Tuesday, November 8, 2011

Team Tips - 3 {Who gets to play?}


The next challenge for teams I have chosen is from Ben N.:
New member ?
“How to select members for a great team?”
The smartest way we have seen people get selected for a team is to have all potential team members attend the team building workshop: Simple Rules and Tools for Great Teams. This session is also known as BootCamp by the originators of the event, Jim and Michele McCarthy, and is based on their book Software for Your Head.

By inviting potential team members to participate in this workshop the boss* is setting some initial conditions which help define the basis for the team. (* see Team Tips - 1)
  1. The workshop is NOT mandatory. Accordingly, the people who attend are only those who want to be there; hence, want to be part of the team
  2. By participating in the session attendees are immersed in the Core Protocols – the Simple Rules and Tools. This helps everyone involved get to experience and practice these foundational behaviours for great teamwork, and some will invest energy in this learning and thrive in it, and some may choose not to
  3. During the session, the team members develop a Shared Vision for that team. If someone doesn't wish to share that vision they are free to follow their own dream and so move out of the original team
  4. The team members that find that the Core Protocols as used by the team deliver on the promise of high band-with communication, fast decision making, the development of trust, a focus on results of high quality, etc. become their own self organized team. Any attendees who don't are again free to not participate, possibly forming their own team working in other ways
The boss gets the result: a self organized team, following Simple Rules and Tools that are repeatable in any situation, scaleable for any size of group, reliably working to produce the best results on time every time. Any attendee who chooses not to be part of this, effectively self-selects themselves off the team.

Our experience with this approach is that:
   a) bosses have used the session to “do the hiring”. That is the immersion becomes the hiring process, and the check for personality chemistry, and the probation period, and any other scrutiny one wishes for in a hiring process. (And the cost of a “normal” personnel search, interview and hire, and possible failure after three months of probation more than pays for the session.)
   b) or alternatively, they have seen after the session who should be, or remain, “on the bus” [Good to Great, Harper Collins, Jim Collins] and can identify those who don't wish to work on the team using the Core Protocols. (Again this saves considerable energy and cost dealing with employees who have turned out not to be a good fit.)

Team
The quick answer then is: Have the team select their own members.
If the team already exists, then they are the best people to determine who will fit well on that team, who can aspire to the team's shared vision, will use the team's commitments to responsible behaviour, and follow the team's protocols for information sharing, decision making, self improvement, development of great products or services, etc.

And just as the great teams work with a bias toward action instead of discussion, and incrementally building prototypes, and perfecting them, they can do the same thing in confirming new members. That is, work with them over a probationary period for everyone to confirm that the newly expanded team is functioning as well or better, and similarly the team is a good fit for the new member.
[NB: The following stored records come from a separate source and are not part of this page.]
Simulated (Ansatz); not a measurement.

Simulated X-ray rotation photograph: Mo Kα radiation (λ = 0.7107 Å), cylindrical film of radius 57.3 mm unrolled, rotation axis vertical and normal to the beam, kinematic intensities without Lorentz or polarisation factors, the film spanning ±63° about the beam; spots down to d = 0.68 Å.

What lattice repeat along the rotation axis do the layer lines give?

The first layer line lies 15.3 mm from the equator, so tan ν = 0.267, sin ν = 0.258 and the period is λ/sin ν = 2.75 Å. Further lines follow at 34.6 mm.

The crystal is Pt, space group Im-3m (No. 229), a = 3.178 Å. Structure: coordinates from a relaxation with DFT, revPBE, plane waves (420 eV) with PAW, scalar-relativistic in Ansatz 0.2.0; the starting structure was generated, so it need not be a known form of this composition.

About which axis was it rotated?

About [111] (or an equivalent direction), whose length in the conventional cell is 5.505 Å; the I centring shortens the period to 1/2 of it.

Great teams learn to let ideas go, and similarly can accept that their world isn't perfect for everyone. Sometimes the shiniest, prettiest, smartest new hire just shouldn't be on this team. The Core Protocols provide the tools to deal with that.

Again, the underlying premise in all these answers is that the team is using the Simple Rules – the Core Commitments in the Core Protocols – and the Tools – the Protocols themselves for their day to day operation. This is simply the smartest approach for any team that we have found.